Pakistan's prime minister fired his national security adviser after he disclosed that the lone surviving Mumbai terrorist is a Pakistani citizen. The move came just hours after the government confirmed the Mumbai attacker was a Pakistani after more than a month of denials.

Mehmud Ali Durrani, Pakistan’s National Security Advisor, was sacked by Prime Minister Yousuf Raza Gilani after he gave "a statement to an Indian news channel regarding Ajmal Kasab without taking him into confidence," Geo News reported. Kasab is the only surviving terrorist behind the late November 2008 military assault on the Indian financial capital of Mumbai. More than 170 people were killed and hundreds were wounded in the assault that closed down the city for three days.

Kasab admitted to Indian police his 10-man team trained in Lashkar-e-Taiba camps in Pakistan with the support of the Inter-Service Intelligence agency and launched their attack from the Pakistani port city of Karachi. Other Lashkar operatives in Indian and Pakistani custody admitted to their involvement the assault.

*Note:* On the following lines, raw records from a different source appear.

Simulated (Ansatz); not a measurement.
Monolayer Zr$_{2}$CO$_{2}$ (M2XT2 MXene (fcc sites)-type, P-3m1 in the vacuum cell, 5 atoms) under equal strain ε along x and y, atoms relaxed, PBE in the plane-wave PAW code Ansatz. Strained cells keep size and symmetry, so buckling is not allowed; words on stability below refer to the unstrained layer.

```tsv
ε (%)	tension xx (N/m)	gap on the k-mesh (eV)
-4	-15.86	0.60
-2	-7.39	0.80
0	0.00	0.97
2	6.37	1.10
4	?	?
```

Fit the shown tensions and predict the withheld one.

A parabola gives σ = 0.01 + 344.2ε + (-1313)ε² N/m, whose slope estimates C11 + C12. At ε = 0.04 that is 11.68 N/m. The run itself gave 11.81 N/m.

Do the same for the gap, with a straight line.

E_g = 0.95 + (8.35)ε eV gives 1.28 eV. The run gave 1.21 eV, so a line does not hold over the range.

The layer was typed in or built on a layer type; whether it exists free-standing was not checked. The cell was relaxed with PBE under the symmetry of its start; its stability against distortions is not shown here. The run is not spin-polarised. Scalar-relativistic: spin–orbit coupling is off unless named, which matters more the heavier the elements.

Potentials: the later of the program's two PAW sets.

"The prime minister said that Durrani’s statement had tarnished the country’s image," the Pakistani news channel reported. A press release issued by the prime minister’s office described Durrani's behavior as "irresponsible" for failing to take Gilani "and other stakeholders into confidence and lack of coordination on matters of national security, " the Associated Press of Pakistan reported.

The dismissal of Durrani occurred on the same day the Pakistani government admitted officially admitted Kasab was a Pakistani citizen. Information Minister Sherry Rehman and Foreign Office Spokesman Muhammad Sadiq both confirmed Kasab was indeed from Pakistan.

Senior Pakistani government officials, including Gilani, Durrani, and President Asif Zardari refused to admit Kasab was a Pakistani citizen, even though Kasab himself admitted he is from Pakistan and submitted a request for consular access. The request is still "under review" by Pakistan's foreign office.

Kasab's family and other Pakistanis from his home town of Fardikot identified him from pictures and said he was recruited by Lashkar-e-Taiba. His father and neighbors were interviewed by Pakistani television and news outlets and confirmed he was indeed from Pakistan. His own father identified him and provided a nearly identical account of his son's background as Kasab gave to Indian intelligence. "This is the truth," Kasab's father told a Pakistani news outlet. "I have seen the picture in the newspaper. This is my son Ajmal."

Pakistan's response was to attempt to bury the information. Security forces cordoned the village, removed Kasab's family from their home and moved someone else in, and forced the townspeople to retract their statements.

Pakistan's refusal to accept Kasab was from Pakistan and claims that the evidence provided by India on how Lashkar-e-Taiba plotted and executed the attack from Pakistan has infuriated Indian officials. Tensions have risen between the two countries. in late December 2008, Pakistan began redeploying troops from the Taliban insurgency-infested Northwest Frontier Province to the eastern border with India due to fears India might retaliate over the Mumbai strike.